Answer: Email sent to the network March of 2009:
I wanted to throw in some direction about the Mentoring time off for state employees.
Yes, absolutely. Time spent with a CASA child qualifies for Mentoring Leave in accordance with the employers’ requirements.
A More “Complete” Answer
Drilling down to find the answer of “really, can one take the time,” is a long road to the simple answer.
1) The State grants up to 40 hours of leave per year on a matching basis to employees who mentor at-risk youth (grades K-12). To qualify, the mentoring activities must be organized through a bona fide mentoring organization.
a. “At-risk youth” means an individual under 21 years of age whose environment increases their chance of academic failure, alcohol and other drug use, involvement in the criminal justice system, or teen pregnancy. [Welf. & Inst. Code 2104(b)] – Clearly CASA children are at risk youth.
b. “Mentoring” means a relationship over a period of time in which caring and concerned adults and older youth provide support, guidance, and help to younger at-risk persons as they go through life. [Welf. & Inst. Code 2104(b)] – Clearly CASAs mentor youth.
c. So, what is a bona fide mentoring organization? – CASAs qualify as they meet the Quality Assurance Standards promulgated several years ago.
The answer to this question begins at the Union bargaining agreement that exists between the employee and the State. For fun you can look here: http://www.dpa.ca.gov/bargaining/contracts/index.htm
Though, by and large each (and perhaps every) bargaining agreement suggests that in order to qualify for the mentoring leave, the mentoring must be done through an organization that meets the “Quality Assurance Standards established by the California Mentoring Initiative Office, Department of Alcohol & Drug Programs.” Meeting these standards seems to qualify a program as a “bona fide” program.

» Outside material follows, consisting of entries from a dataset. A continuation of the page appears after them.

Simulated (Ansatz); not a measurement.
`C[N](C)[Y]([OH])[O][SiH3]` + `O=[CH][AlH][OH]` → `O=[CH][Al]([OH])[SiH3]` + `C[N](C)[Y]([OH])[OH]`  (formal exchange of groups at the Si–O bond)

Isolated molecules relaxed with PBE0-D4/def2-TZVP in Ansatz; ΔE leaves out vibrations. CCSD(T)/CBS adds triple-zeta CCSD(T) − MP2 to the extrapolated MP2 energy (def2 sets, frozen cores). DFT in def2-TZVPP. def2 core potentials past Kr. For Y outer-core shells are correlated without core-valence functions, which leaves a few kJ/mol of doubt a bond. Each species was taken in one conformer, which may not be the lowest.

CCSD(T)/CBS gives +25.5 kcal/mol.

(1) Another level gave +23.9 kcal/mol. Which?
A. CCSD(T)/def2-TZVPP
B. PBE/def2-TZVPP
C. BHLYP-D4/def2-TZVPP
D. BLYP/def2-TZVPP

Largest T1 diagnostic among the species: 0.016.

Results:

Generally, the standards (adopted in 1997, and originally found in the State Department of Alcohol and Drug Programs Publication Number 99-1121) are summarized as follows:
a) A statement of purpose and a long-range plan.
b) A recruitment plan for both mentors and mentees.
c) An orientation for mentors and mentees.
d) Eligibility screening for mentors and mentees.
e) A readiness and training curriculum for all mentors and mentees.
f) A strategy that matches the provider program’s purpose.
g) A monitoring program that includes ongoing assessment.
h) A support, recognition, and retention component, including ongoing peer support, training, and development.
i) Closure steps that include confidential exit interviews.
j) An evaluation process based on an outcome analysis of the mentor program, program criteria, and statement of purpose.
(Welf. & Inst. Code 2106)
Therefore, the ability to take the mentoring leave depends on the bargaining agreement. However, an employee takes the time subject to the other requirements of the employer. For example, it seems from reading these agreements that the leave requires an equal “match” of personal time, i.e. take an hour of personal time, and then you qualify to take an hour of mentoring leave. Also, time cannot be used for travel to and from, etc. etc. Volunteers simply need to coordinate and confirm this with their employer.
However, as long as your CASA program subscribes to these standards (and really all California CASAs do) then it is a bona fide mentoring organization. Of course volunteers “mentor” “at-risk youth,” and therefore, I think anyone would be hard pressed to claim CASA volunteers could not use time spent with their CASA child as qualifying “Mentoring Leave” for state employment.